Aerospike is a highly scalable key value database offering best in class performance. It is typically deployed into real-time environments managing terabyte to petabyte data volumes.
Aerospike will typically be run alongside other scalable distributed software such as Kafka, for system coupling or Spark for analytics. The Aerospike Connect product line makes integration as easy as possible.
This article looks at how Aerospike Spark Connect works in practice by offering a comprehensive and easily reproduced end to end example using aerospike-ansible.
Database Cluster Setup
First take a look at Ansible for Aerospike which explains how to use aerospike-ansible.
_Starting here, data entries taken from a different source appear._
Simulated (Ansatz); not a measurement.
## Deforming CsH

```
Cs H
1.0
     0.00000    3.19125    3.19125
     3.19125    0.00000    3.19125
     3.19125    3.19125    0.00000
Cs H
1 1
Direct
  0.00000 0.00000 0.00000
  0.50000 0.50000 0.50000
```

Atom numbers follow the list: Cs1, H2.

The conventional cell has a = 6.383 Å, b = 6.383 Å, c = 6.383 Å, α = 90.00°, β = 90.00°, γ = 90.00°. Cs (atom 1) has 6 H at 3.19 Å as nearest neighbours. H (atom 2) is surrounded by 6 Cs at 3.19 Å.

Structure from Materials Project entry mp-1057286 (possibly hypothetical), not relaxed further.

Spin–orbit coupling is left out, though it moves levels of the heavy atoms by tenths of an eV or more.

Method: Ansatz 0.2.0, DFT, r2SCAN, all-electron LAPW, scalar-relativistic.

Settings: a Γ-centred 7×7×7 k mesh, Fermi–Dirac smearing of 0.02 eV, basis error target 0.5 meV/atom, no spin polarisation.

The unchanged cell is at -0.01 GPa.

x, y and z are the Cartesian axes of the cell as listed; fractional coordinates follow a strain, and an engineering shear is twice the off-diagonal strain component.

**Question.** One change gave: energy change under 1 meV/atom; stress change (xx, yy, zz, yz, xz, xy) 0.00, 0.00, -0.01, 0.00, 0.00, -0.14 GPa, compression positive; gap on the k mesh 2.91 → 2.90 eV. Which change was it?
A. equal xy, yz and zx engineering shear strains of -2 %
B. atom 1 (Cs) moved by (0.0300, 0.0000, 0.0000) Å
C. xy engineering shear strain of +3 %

In this example I set cluster_instance_type
to c5d.18xlarge in vars/cluster-config.yml
.
Follow the instructions up to and including one touch setup. You'll get as far as
ansible-playbook aws-setup-plus-aerospike-install.yml
ansible-playbook aerospike-java-client-setup.yml
which will give you a 3 node cluster by default, plus a client instance with relevant software installed.
Spark Cluster Setup
This is done via
ansible-playbook spark-cluster-setup.yml
For this example, prior to running, I set spark_instance_type
to c5d.4xlarge in vars/cluster-config.yml
.
This playbook creates a 3 node Spark cluster, of the given instance type, with Spark installed and running. It also installs Aerospike Spark Connect.
Note you will need to set enterprise: true
and provide a path to a valid Aerospike feature key using feature_key: /your/path/to/key
in vars/cluster-config.yml
. You must therefore be either a licensed Aerospike customer, or running an Aerospike trial.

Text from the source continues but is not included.